ATM: Your film was lovely. How long did it take to shoot this film?
SLW: It took me all and all 10 weeks over the course of one year and a half. I made it so that every month I could go for one week to shot.
SLW: I made two short documentaries right before this one. These featured kids in the main character roles. These two films were both about kids coming to sink wells and living out of balance. They were trying to get their parents back. When I was finished with those two films I discovered there are children in the opposite premise. They live in unsafe worlds. I was interested to know where these children go to find stability and comfort. This led me to a conflict zone.
ATM: Describe the intense psychological barriers that Oleg and Yarik are going through.
SLW: I think Oleg is one of the most fortune kids. His grandmother does a lot to shield him from the worse of the worries. This is the worst thing children suffer under. The constant threat of war and shells hitting them. The actual attacks are frightening as they may be. It is worse having this constant fear in you about when and where the attacks are coming. They get use to war in a weird way. This is not natural for a ten year old to tell the difference between bombs shot five or ten kilometers away. No kid should feel like this or have this kind of knowledge.

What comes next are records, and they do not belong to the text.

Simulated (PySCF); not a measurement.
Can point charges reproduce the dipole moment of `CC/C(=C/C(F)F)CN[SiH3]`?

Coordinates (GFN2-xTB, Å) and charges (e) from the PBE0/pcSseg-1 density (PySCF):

ATM: How did you confront them about the story?
SLW: I was traveling shooting my own film. I was with a translator. I went down to the southern part of the frontline. We talked to pupils in school and asked them a basic question about how it is to be afraid. This gives you a good indication of whether the child is emotional and able to describe these things. None of them could until I met Oleg. He was curious to watch me from the very beginning.
He said, “When the first cannon starts to fire I feel there is a cold hand that reaches into my chest. When the motors land and explode it crushes my heart. There is this small lump in my chest.” He was almost ten at the time. I knew this was my main character. It took a little while longer for their grandmother Alexandra to gain my trust. This was because there was a lot of talk and rumors going around in these small cities that people were posing as NGOs to steal people’s organs.
ATM: Explain how you upheld a strong demeanor while being in the midst of this corruption.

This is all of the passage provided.